Rancher is feeling like a mistake. Help!

William_Flanagan · December 9, 2016, 12:55pm

I posted before about 2.5 weeks ago, and got no help.

We have been “using” Rancher for 2+ months, in production, and committed to it for production, which is feeling like a mistake.

We can put a light load on it, and it seems to work fine… but once you push anything to it (30 to 50 services), it starts really misbehaving… deployments taking 1 hour+, a lot of services not starting or working, the front end not responding.

And, the UI goes unresponsive, forcing a reboot.

I’m not sure what the problem is with it. We’ve tried a myriad of things. I posted 2+ weeks ago, filled in a bunch of details for people, and got no answer.

So, Is Rancher BS and not really ready for this? I need to know. It’s killing my little startup at this point, with a simple “code push” causing massive instability, downtime, and an 1 day+ of cleaning crap up to get things running again.

HELP!

William_Flanagan · December 9, 2016, 1:38pm

To add to this, our logs are full of this:

time=“2016-12-09T13:35:16Z” level=info msg=“Setting log level” logLevel=info
time=“2016-12-09T13:35:16Z” level=info msg=“Starting go-machine-service…” gitcommit=v0.34.1
time=“2016-12-09T13:35:16Z” level=info msg="Waiting for handler registration (1/2)"
time=“2016-12-09T13:35:16Z” level=info msg=“Starting rancher-compose-executor” version=v0.12.0
time=“2016-12-09T13:35:28Z” level=fatal msg=“Exiting go-machine-service: Timed out waiting for transtion.”

If that helps.

William_Flanagan · December 9, 2016, 2:24pm

Another bit of data… our image sizes are pretty large: ~= 2g, if that makes any difference?

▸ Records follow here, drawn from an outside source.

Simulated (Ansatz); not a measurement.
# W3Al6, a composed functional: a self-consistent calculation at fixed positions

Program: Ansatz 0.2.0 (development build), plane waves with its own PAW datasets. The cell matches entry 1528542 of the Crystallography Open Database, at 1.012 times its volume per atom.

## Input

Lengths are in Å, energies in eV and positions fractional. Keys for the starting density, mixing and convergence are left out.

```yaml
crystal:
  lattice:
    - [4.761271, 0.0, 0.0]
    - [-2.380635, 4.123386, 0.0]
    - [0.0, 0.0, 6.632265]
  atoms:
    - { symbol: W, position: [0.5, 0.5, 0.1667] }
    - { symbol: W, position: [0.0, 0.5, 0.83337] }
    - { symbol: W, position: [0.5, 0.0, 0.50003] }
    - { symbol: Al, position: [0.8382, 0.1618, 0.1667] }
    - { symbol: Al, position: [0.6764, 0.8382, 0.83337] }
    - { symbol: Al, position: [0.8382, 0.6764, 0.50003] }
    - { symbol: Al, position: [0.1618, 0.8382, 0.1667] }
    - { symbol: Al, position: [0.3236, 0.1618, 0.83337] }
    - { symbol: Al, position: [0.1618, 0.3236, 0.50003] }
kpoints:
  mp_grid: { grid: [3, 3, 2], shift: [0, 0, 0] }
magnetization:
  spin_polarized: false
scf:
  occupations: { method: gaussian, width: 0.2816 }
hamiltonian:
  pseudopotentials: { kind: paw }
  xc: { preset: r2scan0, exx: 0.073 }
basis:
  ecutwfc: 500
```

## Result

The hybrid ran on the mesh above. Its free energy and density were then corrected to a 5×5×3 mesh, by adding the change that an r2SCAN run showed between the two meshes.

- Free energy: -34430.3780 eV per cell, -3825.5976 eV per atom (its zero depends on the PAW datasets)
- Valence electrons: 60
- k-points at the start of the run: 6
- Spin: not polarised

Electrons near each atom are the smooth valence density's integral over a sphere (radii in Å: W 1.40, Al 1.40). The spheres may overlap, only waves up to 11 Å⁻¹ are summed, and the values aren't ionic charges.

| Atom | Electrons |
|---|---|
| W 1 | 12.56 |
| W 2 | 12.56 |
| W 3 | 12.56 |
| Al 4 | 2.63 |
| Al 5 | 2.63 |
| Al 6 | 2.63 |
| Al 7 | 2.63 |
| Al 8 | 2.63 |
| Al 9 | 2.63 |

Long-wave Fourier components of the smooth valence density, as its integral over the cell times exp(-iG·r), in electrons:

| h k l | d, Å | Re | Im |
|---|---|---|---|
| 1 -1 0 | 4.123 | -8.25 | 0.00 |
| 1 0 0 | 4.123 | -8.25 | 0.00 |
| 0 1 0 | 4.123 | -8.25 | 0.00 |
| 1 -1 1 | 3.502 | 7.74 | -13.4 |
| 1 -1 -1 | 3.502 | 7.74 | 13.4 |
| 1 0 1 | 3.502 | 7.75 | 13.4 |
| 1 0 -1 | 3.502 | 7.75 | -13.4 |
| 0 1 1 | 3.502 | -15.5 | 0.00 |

denise · December 9, 2016, 7:15pm

It seems like your rancher-compose-executor is not able to start up. Could you try this on the host running rancher server?

docker exec <rancher_server_container_ID> killall -9 rancher-compose-executor

William_Flanagan · December 9, 2016, 10:11pm

i will do this…

But, this happens with any deployment/load.

I worked all morning to reduce the image size to around 1Gb. We managed to get a subset of the system up but now, as is becoming usual with Rancher… the UI is giving us the grey spinning and no actual UI now. The “work” of setup is already done (I think), and now it just died.

Would this error cause that?

William_Flanagan · December 9, 2016, 10:25pm

According to Raghav, right now, the executor is not failing right now. However, the UI is returning the spinner, but then not returning anything else.

Refreshing, different browsers, different locations–all have this same result. It will continue until we restart the docker container.

I have taken to calling it the grey cow of death, as the screenshot doesn’t show it greys out over time.

William_Flanagan · December 9, 2016, 10:29pm

P.s. We have done your command… doesn’t change anything.

William_Flanagan · December 9, 2016, 10:38pm

To give even more data. this is an 8 core, 64GB RAM machine with a 1Tb disk. Database is hosted on same machine. The machine doesn’t show any load at all.

William_Flanagan · December 9, 2016, 11:04pm

Here is the end of our logs. The agents don’t seem to be reachable, and UI is unresponsive.

Network characteristics: 1Gb private LAN between all nodes.

Phillip_Ulberg · December 10, 2016, 4:44am

What version of Rancher? What version of Docker? is the DB internal to Rancher server, or do you have a mysql service running on the box which holds the DB? Where are your servers hosted? What are the specs of the Rancher hosts? What is the disk I/O of the Rancher server and hosts when it takes 1 hour to deploy something.

Is there any firewall or proxy between the hosts and the Rancher server?

rawmind · December 10, 2016, 11:38am

Hi @William_Flanagan…

We are so sorry about the problems you are suffering. Obviously, this behavior doesn’t seem normal.

Additionally to @Phillip_Ulberg questions, could you please tell us, how many servers do you have?? Your system is comming from an upgrade or is a fresh installation?? Your rancher server is installed in HA or standalone??

Is there any possibility that we could connect to your system to take a deeper view??

Thanks, best regards…

vincent · December 10, 2016, 5:29pm

(FYI @ibuildthecloud and I went through a bunch of stuff with @William_Flanagan on IRC Friday and at least one problem is the external DB being non-responsive)

William_Flanagan · December 14, 2016, 1:17pm

Hey all,

So, update. Totally wiping and starting from scratch, doing a bunch of tuning to get the system as clean and pristine as possible, changing our deploy strategy to catalog updates and a manual, 1 by 1, push, we were able to get through an initial deploy.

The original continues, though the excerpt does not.